It was not easy to switch from Nikon to Canon, especially since I owned every "fast" professional lens Nikon produces. From the fisheye to the 800mm and two 400mm f2.8 lenses, it was a very difficult choice financially and also to end my loyalty to Nikon after 30 years. Selling all of my used gear and basically starting over was an adventure in itself. What I can offer is that since I made the switch the customer service that I've received from Canon has been impressive, as I'm hard on my gear and push the limits. The recent firmware update for my 5D Mark III pushed the standards even higher. It's difficult after purchasing an expensive piece of hardware to give it a thumbs down, as know one wants to admit making a bad decision.
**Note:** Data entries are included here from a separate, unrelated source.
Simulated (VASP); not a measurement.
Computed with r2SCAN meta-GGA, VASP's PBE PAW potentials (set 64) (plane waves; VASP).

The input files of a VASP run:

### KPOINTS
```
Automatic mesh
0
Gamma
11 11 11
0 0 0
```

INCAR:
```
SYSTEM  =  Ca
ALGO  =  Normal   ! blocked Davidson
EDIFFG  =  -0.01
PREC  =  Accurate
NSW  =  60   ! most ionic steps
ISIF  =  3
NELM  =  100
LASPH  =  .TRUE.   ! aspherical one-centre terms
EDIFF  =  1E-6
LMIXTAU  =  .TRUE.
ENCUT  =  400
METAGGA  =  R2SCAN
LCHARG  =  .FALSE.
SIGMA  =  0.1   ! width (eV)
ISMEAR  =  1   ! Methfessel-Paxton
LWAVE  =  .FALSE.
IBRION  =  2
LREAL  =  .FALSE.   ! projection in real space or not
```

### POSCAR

Comment edited 2 times, last edit 3 minutes after posting

I just got my D800 2 days ago, coming from D7000.
I do not own the very expensive lenses everyone say to be the "MUST" on the D800/E. And that was my very big concern about getting this camera.
I tested it with my 70-300VR and even with my 24-85 AFD. It works just GREAT !
Maybe I unconsciously take a bit more care in holding the camera when shooting. But that is the point also for every amateur... improving the technique.
Still, IMHO... I am very happy I didn't go for the smaller D610. Worth every penny I spent for it. I am VERY happy I did it.
I did my homework of course, and checked the left AF points. All is fine for me.
I found the shutter noise to be a bit kinky compared to D7000... not as "smooth" but it seems normal for FX.
If you are Amateur, go for it and be happy if your budget allows it. You will certainly be with the D800, no matter you need or don't the extra mpx. It is a monster.

Comment edited 51 seconds after posting
1 upvote

I agree that to take full advantage of the D800E quality, it demands extra care when shooting and using the best lenses. I'm looking at the Sony A7R for a possible future purchase, maybe easier when backpacking. I also don't care for the very curvy, roundish look of the Nikon and Canon offerings.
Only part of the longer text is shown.